They were saying to each other, “Who’s going to roll the stone away from the entrance for us?”

When they looked up, they saw that the stone had been rolled away. (And it was a very large stone!)

Going into the tomb, they saw a young man in a white robe seated on the right side; and they were startled.

But he said to them, “Don’t be alarmed! You are looking for Jesus of Nazareth, who was crucified.

He has been raised.

He isn’t here.

Look, here’s the place where they laid him.

Go, tell his disciples, especially Peter, that he is going ahead of you into Galilee.

You will see him there, just as he told you.”

Overcome with terror and dread, they fled from the tomb. They said nothing to anyone, because they were afraid.

Frederick Buechner, an ordained Presbyterian minister and the author of more than thirty published books, tells us:

The symbol of Easter is the empty tomb. 

You can’t depict or domesticate emptiness. 

You can’t make it into pageants and string it with lights.

It doesn’t move people to give presents to each other or sing old songs. 

It ebbs and flows all around us, the Eastertide. 

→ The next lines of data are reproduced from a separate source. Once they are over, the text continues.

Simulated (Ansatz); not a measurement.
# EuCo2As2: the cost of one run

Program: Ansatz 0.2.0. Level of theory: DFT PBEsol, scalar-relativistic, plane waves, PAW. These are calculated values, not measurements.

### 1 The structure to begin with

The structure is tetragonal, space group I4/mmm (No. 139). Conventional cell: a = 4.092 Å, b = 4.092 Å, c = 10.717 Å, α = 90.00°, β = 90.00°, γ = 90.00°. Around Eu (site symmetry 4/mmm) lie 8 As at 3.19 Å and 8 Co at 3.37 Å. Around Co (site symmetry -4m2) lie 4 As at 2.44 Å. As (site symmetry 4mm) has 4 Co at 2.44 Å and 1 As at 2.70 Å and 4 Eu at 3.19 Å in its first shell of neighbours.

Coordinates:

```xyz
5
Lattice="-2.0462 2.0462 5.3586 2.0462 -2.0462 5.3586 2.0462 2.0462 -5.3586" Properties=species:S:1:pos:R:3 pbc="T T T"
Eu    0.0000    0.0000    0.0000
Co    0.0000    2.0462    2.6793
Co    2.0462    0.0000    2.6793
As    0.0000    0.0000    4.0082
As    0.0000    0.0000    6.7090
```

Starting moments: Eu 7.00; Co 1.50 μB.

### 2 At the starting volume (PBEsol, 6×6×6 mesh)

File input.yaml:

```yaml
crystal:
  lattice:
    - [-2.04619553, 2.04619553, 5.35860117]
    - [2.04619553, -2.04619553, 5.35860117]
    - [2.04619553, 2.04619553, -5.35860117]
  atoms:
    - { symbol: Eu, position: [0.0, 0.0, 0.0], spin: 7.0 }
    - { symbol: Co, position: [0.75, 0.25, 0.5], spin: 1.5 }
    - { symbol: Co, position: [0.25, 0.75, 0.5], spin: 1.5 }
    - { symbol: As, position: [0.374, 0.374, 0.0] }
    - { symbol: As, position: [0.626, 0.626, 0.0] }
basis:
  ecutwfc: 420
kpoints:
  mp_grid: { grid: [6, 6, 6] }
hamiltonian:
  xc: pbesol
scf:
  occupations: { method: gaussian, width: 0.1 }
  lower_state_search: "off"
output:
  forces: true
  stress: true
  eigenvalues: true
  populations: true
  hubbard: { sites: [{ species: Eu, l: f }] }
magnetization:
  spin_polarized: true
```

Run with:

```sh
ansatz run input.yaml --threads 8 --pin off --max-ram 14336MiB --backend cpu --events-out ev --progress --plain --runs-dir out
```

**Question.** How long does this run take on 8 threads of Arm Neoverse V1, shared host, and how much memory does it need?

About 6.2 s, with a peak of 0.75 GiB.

Even the great choruses of Handel’s Messiah sound a little like a handful of crickets chirping under the moon.

He rose…

If it is true, there is nothing left to say. 

If it is not true, there is nothing left to say. 

For believers and unbelievers both, life has never been the same again. 

For some, neither has death. 

What is left now is the emptiness. 

There are those who, like Magdalene, will never stop searching it till they find his face.

Mark’s gospel ends differently than all of the gospels. It is the only gospel that leaves us with an alarmed, frightened trio of women:

Mary Magdalene, James’ mother, Mary, and Salome, the wife of Zebedee and mother of the brothers James and John.

Mary Magdalene, James’ mother, Mary, and Salome, the wife of Zebedee and mother of the brothers James and John.

They arrive at Jesus’ tomb, go inside, and see a young man who tells them that Jesus has been raised. Go and tell the disciples, especially Peter. They don’t see Jesus. They don’t talk to Jesus.

Overcome with terror and dread, they fled from the tomb. They said nothing to anyone, because they were afraid.

They were alarmed!

And like all alarmed, scared and frightened people—they fled—they ran! Mark’s gospel leaves us with what seems like a very imperfect and unsatisfying ending. Additional words have been added to Mark’s gospel to give it a more perfect and satisfying ending. Most Biblical scholars stand firm that the ending of Mark that we heard today is the true and perfect ending.

Forty years ago three men decided to write something perfect.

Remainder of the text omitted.